The statute governing us, 28 U.S.C. Sec. 2281, requires the convening of a three-judge court when what is sought is an "injunction restraining the enforcement, operation or execution of any State statute by restraining the action of any officer of such State in the enforcement or execution of such statute . . . ." This has been said not to apply to a state statute which relates to a matter not "of statewide concern but [which] affects exclusively a particular district [in the state]." Rorick v. Board of Commissioners, 307 U.S. 208, 212, 59 S.Ct. 808, 811, 83 L.Ed. 1242 (1939). Later, the Court referred to convening a Sec. 2281 court to hear challenges to "state law the application of which is state-wide", Cleveland v. United States, 323 U.S. 329, 65 S.Ct. 280, 89 L.Ed. 274 (1945), thereby seemingly focusing more on the application or impact of the state statute, rather than on the breadth of the concerns which it manifested. This view was reinforced in Moody v. Flowers, 387 U.S. 97, 101-102, 87 S.Ct. 1544, 1548, 18 L.Ed.2d 643 (1967), which indicated that a three-judge court was proper "only when a state statute of general and statewide application is sought to be enjoined . . . [and not when] state officers [perform] matters of purely local concern." Where the " 'statute' . . . is one of limited application, concerning only a particular county", id. at 104, 87 S.Ct. at 1549, a single judge should hear the cause. Most recently, certain language in Board of Regents v. New Left Education Project, 404 U.S. 541, 543, 92 S.Ct. 652, 654, 30 L.Ed.2d 697, if taken out of context, might be said to confirm the propriety of determining whether a "state statute [has] only a local impact"-as opposed to a statewide impact-as the touchstone for deciding the applicability of Sec. 2281.

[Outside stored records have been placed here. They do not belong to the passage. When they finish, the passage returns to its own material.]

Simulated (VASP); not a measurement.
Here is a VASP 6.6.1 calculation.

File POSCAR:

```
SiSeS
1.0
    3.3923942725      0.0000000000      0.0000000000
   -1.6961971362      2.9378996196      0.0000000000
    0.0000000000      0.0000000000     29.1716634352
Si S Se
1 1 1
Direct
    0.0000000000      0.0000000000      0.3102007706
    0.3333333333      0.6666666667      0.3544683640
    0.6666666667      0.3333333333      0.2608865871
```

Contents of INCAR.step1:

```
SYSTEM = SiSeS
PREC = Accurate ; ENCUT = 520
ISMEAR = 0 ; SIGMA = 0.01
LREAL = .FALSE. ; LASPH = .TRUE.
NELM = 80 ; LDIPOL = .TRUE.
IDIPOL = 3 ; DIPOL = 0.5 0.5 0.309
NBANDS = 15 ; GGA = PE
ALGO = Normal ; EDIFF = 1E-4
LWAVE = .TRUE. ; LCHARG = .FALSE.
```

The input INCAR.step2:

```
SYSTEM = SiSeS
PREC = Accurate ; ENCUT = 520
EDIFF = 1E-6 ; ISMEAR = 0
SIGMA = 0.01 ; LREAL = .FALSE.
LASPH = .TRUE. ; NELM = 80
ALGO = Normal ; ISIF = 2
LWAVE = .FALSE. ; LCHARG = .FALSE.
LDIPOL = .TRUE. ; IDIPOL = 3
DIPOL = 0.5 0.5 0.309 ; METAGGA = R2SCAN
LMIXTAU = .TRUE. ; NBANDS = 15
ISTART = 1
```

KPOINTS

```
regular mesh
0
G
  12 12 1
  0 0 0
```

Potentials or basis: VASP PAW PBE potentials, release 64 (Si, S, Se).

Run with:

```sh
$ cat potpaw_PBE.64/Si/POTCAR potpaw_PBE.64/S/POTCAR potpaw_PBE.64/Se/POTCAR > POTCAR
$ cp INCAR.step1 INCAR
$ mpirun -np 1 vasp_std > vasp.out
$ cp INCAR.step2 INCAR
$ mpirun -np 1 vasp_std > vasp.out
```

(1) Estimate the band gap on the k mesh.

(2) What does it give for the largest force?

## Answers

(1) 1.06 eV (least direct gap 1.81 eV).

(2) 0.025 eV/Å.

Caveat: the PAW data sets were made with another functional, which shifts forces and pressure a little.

The district court apparently relied solely upon the "application" or "impact" test and decided that appellants had not demonstrated any statewide application of Sec. 1152(b). But we do not think that "local impact", measured in terms of geography, is alone the decisive factor. As the reference in Moody v. Flowers, supra, 387 U.S. at 102, 87 S.Ct. 1544, to "purely local concern" suggests, single judge jurisdiction is premised not only upon local impact but upon the absence from the challenged state statute of a significant expression of statewide policy. "The crux of the [three-judge court] business is procedural protection against an improvident state-wide doom by a federal court of a state's legislative policy." Phillips v. United States, 312 U.S. 246, 251, 61 S.Ct. 480, 483, 85 L.Ed. 800 (1940).


In Alabama State Teachers Ass'n v. Alabama Public School & College Authority, 393 U.S. 400, 89 S.Ct. 681, 21 L.Ed.2d 631 (1969), the Court summarily affirmed a three-judge court decision that a state statute directing the issuance of bonds for construction of one state university in one city did not contribute to racial segregation. In New Left, the Court left no doubt that Alabama State Teachers Ass'n had been properly before it, stating that "that action, although having a local impact, [was alleged to be] expressive of an official, statewide policy to maintain a racially identifiable, dual system of education. . . . [Thus] a statewide policy was sufficiently implicated to sustain the jurisdiction of the three-judge court . . . ." New Left, supra, 404 U.S. at 544 n. 2, 92 S.Ct. at 654.


There can be no doubt here that an analogous "official, statewide policy" to give all Puerto Ricans a voice in the affairs of San Juan is implicated in Sec. 1152(b). Reference to predecessors of the challenged statute reveals that Act No. 99, Sec. 55 (1931), first established an appointed Board of Commissioners for the capital of Puerto Rico with a changeover to a fully elected board to occur in 1937. However, Act No. 10 (1936) amended the 1931 law to provide for a nine-member Board with five popularly elected members and four appointed by the Governor. In 1960 the present law was enacted whereby the Governor appoints five of seventeen members.*


The rationale underlying the current law was thus expressed by the Majority Leader of the Senate:


"Now the decision has been that there be, in the municipality of San Juan, where the country's general interests are represented, an indirect intervention by the collective will of the people, in some specific form, by determining the style in which its government shall be constituted.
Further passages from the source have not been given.